The Philippine government expects 65 out of 82 provinces will likely suffer droughts until May 2024 due to El Niño. -- Reuters

By Luisa Maria Jacinta C. Jocson, Reporter

THE PHILIPPINES may not be able to achieve the upper end of the government’s 6.5-8% growth target next year amid global headwinds and the El Niño weather event, National Economic and Development Authority (NEDA) Secretary Arsenio M. Balisacan said.

“I would not, this early, give away the 6.5% target, but the 8% may already be out of (reach). Reducing the range is one proposal, but we’ll see once we get all the information,” Mr. Balisacan told reporters at a briefing in Ortigas on Wednesday.

The NEDA chief cited risks such as the El Niño, which is expected to persist until the second quarter of 2024 and may send food prices spiraling.

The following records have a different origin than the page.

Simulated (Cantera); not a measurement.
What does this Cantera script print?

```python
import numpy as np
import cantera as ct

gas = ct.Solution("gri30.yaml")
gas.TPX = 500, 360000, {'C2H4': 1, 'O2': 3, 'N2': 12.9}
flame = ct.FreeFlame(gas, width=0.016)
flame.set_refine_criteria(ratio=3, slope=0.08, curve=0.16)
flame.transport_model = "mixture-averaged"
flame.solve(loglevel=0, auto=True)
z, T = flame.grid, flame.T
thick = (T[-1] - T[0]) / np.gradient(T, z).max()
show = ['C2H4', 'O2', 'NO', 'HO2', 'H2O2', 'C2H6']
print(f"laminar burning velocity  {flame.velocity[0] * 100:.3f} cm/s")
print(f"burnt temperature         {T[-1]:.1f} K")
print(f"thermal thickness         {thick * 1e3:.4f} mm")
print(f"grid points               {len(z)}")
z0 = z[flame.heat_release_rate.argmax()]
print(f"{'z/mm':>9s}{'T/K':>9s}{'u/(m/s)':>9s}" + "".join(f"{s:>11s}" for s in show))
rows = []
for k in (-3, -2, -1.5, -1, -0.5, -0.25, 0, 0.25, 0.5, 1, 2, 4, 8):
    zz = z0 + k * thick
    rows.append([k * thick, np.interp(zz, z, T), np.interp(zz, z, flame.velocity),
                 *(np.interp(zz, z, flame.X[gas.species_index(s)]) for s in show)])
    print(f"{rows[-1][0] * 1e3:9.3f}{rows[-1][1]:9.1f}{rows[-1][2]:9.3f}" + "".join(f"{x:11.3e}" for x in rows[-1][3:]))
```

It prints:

Mr. Balisacan said he will maintain the 6.5-8% gross domestic product (GDP) growth target for the medium term.

“The reality next year is all the major multilateral agencies are seeing that the global economy is not as expansive as initially expected. For us to also ignore that is not good as well. There’s no harm in reducing that 8% to some-thing lower to be realistic, but not lower the 6.5% because then you’re surrendering too early,” he added.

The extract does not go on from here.